In our previous blog post, we provided an overview of how organizations can leverage an intelligence-driven, hypothesis-based approach to threat hunting for improving overall cyber resilience. Now, we’ll dive deeper into Accenture’s approach, exploring the phases of our threat hunting cycle and sharing a recent case study from our Cyber Investigation and Forensics Response (CIFR) team.


The Hunting Cycle: A Closed-Loop
Accenture follows a phased and iterative threat hunting life cycle. Underpinned by threat intelligence and situational awareness, this closed-loop life cycle is intended to promote the proactive, analytical, and creative nature of threat hunting missions while simultaneously feeding hunt outputs back to inform and enrich an organization’s entire Cyber Defense Program.

Exhibit 1: Accenture’s Intelligence-Driven, Hypothesis-Based Hunting Cycle. Copyright © 2019 Accenture. All rights reserved.

Exhibit 1: Accenture’s Intelligence-Driven, Hypothesis-Based Hunting Cycle. Copyright © 2019 Accenture. All rights reserved.


Setting the Stage – Visibility and Situational Awareness

Leveraging a recent threat hunting mission executed by Accenture at a global Financial Institution (FI), we’ll illustrate how to apply our approach in practice. For this particular case, Accenture leveraged an Endpoint Detection and Response (EDR) solution for primary endpoint visibility, as well as network sensors for bespoke network metadata capture with visibility at the primary egress/ingress points and the core network. Additionally, our tooling ingested contextualized asset data and threat intelligence for further telemetry and enrichment across data sets.

Now, let’s go hunting.


Phase 1: Hypothesize

All hunt missions begin with a good hypothesis. Given a suspected attacker’s tactics, techniques, and procedures (TTPs), threat hunters draw on threat intelligence, environmental knowledge, and their own experience and creativity to construct a plausible path to detection. The goal is to determine what threat may be targeting a company, where or what may be targeted within the environment, and how a threat may take advantage of an existing user or process to bypass security controls and achieve a given objective while remaining well-hidden.

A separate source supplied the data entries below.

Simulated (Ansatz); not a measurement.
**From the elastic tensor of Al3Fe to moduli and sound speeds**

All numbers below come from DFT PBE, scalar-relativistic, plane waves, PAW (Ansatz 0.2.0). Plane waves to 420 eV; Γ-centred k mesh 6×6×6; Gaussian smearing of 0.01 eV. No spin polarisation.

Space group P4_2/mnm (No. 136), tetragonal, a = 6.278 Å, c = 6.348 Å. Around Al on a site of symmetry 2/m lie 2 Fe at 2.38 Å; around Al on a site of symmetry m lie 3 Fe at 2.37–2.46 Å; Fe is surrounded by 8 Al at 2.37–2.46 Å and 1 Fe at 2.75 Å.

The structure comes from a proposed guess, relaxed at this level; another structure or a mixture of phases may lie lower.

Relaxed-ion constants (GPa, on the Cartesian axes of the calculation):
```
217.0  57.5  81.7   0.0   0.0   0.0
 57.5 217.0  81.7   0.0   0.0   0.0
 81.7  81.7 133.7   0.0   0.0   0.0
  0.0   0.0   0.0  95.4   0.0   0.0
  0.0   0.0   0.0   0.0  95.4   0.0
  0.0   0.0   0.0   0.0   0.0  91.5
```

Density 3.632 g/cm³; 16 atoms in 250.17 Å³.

For example, if hunters know that malicious use of native tools, such as PowerShell or PsExec, and publicly available tools, such as Mimikatz and CobaltStrike, can be difficult to detect via passive monitoring, they may hypothesize that an attacker may be taking this approach to conduct internal reconnaissance, execute a payload or scheduled task, move laterally, or escalate privileges. At Accenture, our hypothesis-driven hunting methodology is aligned with the MITRE ATT&CK frameworki and enriched with our team’s deep understanding of the adversary mindset: “If I were a bad guy, how would I do it?”

FI Case Study: Our hypothesis-driven approach, combined with situational awareness of the FI’s technology environment, strategic threat intelligence from iDefense, as well as tactical intelligence from various sources, drove Accenture to hunt for abnormal patterns in Domain Name System (DNS) traffic, specifically leveraging TTPs employed by a particular threat group observed in the wild.


Exhibit 2: MITRE TTPs Observed.


Phase 2: Research

Threat hunters research the feasibility of their hypotheses by applying threat intelligence, existing knowledge of the organization, and hunting use cases. On occasion, a use case may provide enough threat data to design a plan of attack. However, if no use case exists, hunters will research the threat to develop searchable indicators or patterns.

For example, a company’s current monitoring capabilities may not be able to detect a threat that employs identifiable DNS patterns for command and control (C2). Hunters can conduct technology and asset environment calibrations, as necessary and in an iterative fashion, to gain a baseline understanding of data sources, tools, and other contextual information that could help with the hunt mission.

FI Case Study: Accenture considered a few important fundamentals:

  1. What is DNS and how does it work ?
    • At a very high level, DNS is the protocol that converts human readable hostnames like www.accenture.com to an IP 143.204.158.14.
  2. As hunters, why do we watch DNS so closely?
    • Because of the ubiquity of the DNS protocol, it is an ideal location and transport for threat actors to “hide in plain sight.” It also lets threat actors change their back-end infrastructure without having to update their tooling.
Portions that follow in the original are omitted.